Saturday, February 14, 2009

Geert Verbeke - Three Questions

Geert Verbeke photo copyright Jenny Ovaere
Geert Verbeke is our guest this week for a round of Haiku - Three Questions. He writes:

Born in Kortrijk, Flanders (Europe) on 31 May 1948. Father of four and husband of one! Children: Hans (1969), Saskia (1972), Merlijn (1984) & Jonas (1986). His soul mate is Jenny Ovaere, ex-teacher now companion for Joker travelling. Author of poetry, novels, meditations & fairy tales, has written haiku since 1968. Wrote a few books about singing bowls. Survives excellently without membership cards or decorations. Agnostic thinker & liberal Democrat. Recorded 11 CDs with relaxation music on Singing Bowls. His pathway has taken various avenues, he did some 'bread and butter' jobs: factory worker, service station attendant, artist, parks department worker, jazz-photographer, volunteer in terminal care & expert in Creative Problem-Solving (C.O.C.D, Antwerp). Geert does not claim to be a guru nor a teacher.

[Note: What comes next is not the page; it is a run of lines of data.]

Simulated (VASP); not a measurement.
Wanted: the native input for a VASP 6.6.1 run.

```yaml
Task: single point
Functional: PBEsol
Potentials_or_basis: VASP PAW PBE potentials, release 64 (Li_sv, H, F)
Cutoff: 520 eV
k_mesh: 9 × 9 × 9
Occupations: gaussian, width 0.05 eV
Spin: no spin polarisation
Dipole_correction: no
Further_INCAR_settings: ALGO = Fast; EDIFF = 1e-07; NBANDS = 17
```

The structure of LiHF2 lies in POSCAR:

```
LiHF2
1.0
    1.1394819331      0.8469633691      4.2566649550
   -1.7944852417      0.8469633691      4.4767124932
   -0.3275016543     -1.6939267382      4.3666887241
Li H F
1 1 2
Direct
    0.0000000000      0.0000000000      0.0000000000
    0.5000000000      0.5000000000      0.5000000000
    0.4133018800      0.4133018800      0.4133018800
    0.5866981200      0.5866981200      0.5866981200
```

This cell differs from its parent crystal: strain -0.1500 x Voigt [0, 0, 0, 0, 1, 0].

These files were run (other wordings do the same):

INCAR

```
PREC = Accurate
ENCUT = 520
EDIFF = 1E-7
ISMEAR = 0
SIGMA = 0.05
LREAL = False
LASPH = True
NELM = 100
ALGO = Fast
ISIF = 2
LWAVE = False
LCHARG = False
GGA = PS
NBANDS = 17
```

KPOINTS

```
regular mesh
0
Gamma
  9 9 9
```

1) Why do you write haiku?

I have been writing and publishing haiku for over 40 years now. The reason? I like observing and reflecting, as a modest but eager student. Becoming a master is not my aim. I write haiku to study in depth my own mind in confrontation with poetry, zen, world peace and all kinds of extraordinary stuff such as you, the moon, koi, etc.

2) What other poetic forms do you enjoy?

Besides haiku, I love in particular tanka, haibun and haiga, but fragmentation is not my purpose. All haiku are poetry!

3) Of the many wonderful haiku you've written, what do you consider to be your top three?

A haiku is no sheer drudgery, no top-class sport. What this means is that my haiku are not written for the victory platform of a bicycle race, not with the Tour de France in my mind! Sorry, I have no top three. I can only give you two haiku and a tanka chosen at random:


old pond
master Bashō jumps
the smell of sake

(from my book Frogs, published by Cyberwit, India)


the monks
drink green tea
the abbot sleeps

(from my book Thé Toi, published by Cyberwit, India)


when I pare apples
you calmly slice tomatoes
as soon as I kiss you
you strew flour in my hair
and on the kitchen floor

(from my book Tanka, published by Cyberwit, India)


Geert Verbeke

Leo Baekelandlaan 14
8500 Kortrijk
Flanders -Belgium

Europe


WEB HOME PAGE: http://www.haikugeert.net
BLOG REIZEN - JOURNEYS: http://haikugeert.skynetblogs.be
BLOG SCHRIJVEN - WRITING : http://haiku-e-zine.skynetblogs.be



If you've been enjoying this weekly series and have not contributed, please consider sharing your response to the three little questions that Geert answered. You must be a published poet in order to participate.

Christopher Herold will be our guest next week.

2 comments:

Magyar said...

As always Geert, interesting_
_m

isabella mori said...

it is interesting to see haiku and similar poetry from another person like me, for whom, i presume, english is not his mother tongue.

a japanese art form written in english by a flemish (?) writer. yes!

i notice geert does not use punctuation. that is always a matter of a - question mark for me. do i use it? don't i? when? why? why not?

i really enjoyed "when i pare apples". a rich image.

what do you mean by "participating", by the way?